THEY begin with a dead dog, shadowy footsteps, confiscated books. Soon the National Gallery is purged; eerie towers survey the coast; mobs stalk the countryside destroying artworks - and those who resist.
THEY capture dissidents - writers, painters, musicians, even the unmarried and childless - in military sweeps, 'curing' these subversives of individual identity.
Survivors gather together as cultural refugees, preserving their crafts, creating, loving and remembering. But THEY make it easier to forget ...
Lost for half a century, newly introduced by Carmen Maria Machado, Kay Dick's They (1977) is a rediscovered dystopian masterpiece of art under attack: a cry from the soul against censorship, a radical celebration of non-conformity - and a warning.
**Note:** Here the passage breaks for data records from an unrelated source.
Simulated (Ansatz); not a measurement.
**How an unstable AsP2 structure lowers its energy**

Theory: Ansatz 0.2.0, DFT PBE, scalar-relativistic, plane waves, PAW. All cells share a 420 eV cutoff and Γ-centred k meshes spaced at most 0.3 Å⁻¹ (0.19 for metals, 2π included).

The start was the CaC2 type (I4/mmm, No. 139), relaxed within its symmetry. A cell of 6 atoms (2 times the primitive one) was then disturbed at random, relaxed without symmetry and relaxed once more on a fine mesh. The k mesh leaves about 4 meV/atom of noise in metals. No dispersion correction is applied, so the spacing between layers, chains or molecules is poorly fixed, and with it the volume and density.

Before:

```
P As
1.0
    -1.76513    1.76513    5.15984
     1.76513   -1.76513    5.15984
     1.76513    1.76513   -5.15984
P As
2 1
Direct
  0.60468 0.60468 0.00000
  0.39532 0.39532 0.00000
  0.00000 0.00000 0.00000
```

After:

'Delicious and sexy and downright chilling ... Read it!' Rumaan Alam
'Crystalline ... The signature of an enchantress.' Edna O'Brien
'I'm pretty wild about this paranoid, terrifying 1977 masterpiece.' Lauren Groff
'Deft, dread filled, hypnotic and hopeful. Completely got under my skin.' Kiran Millwood Hargrave
'Lush, hypnotic, compulsive ... A reminder of where groupthink leads.' Eimear McBride
'A masterwork of English pastoral horror: eerie and bewitching.' Claire-Louise Bennett
'A short shocker: creepy, disturbing, distressing and highly enjoyable.' Andrew Hunter Murray
'A fascinating, rare book: prophetic, chilling and a reminder from the past that we have everything to fight for in the future.' Salena Godden
PUBLISHERS WEEKLY
Harsh punishments await anyone bucking society's norms in this eerie, atmospheric story from English writer Dick (1915–2001) first published in 1977 (before The Two Faces of Robert Just, as Jeremy Scott). The unnamed, ungendered narrator is a writer living on the English coast who spends their time visiting other writers and artists. Meanwhile, a group known only as "they" are bent on destroying art and literature and on punishing artists. The anonymous band lurks in the countryside, pilfering books and artworks, and punishing those who refuse to give up their creative enterprises. When a writer refuses to burn her manuscript, the group severely burns her writing hand. But the attacks are also haphazard and often leave people unscathed, creating uncertainty as artists continue about their business. The narrator, meanwhile, rejects encouragement to give up living alone ("They fear solitary living, therefore envy it," a friend says), even as "they" become more aggressive. The faceless nature of the antagonists—whose philosophy, goals, and power structures are unspoken—runs counter to other mid-century dystopian tales and leaves space for interpretation. In place of plot, Dick creates a pervasive sense of dread for those who give their lives to art. This unsettling dreamlike endeavor is a worthy rediscovery.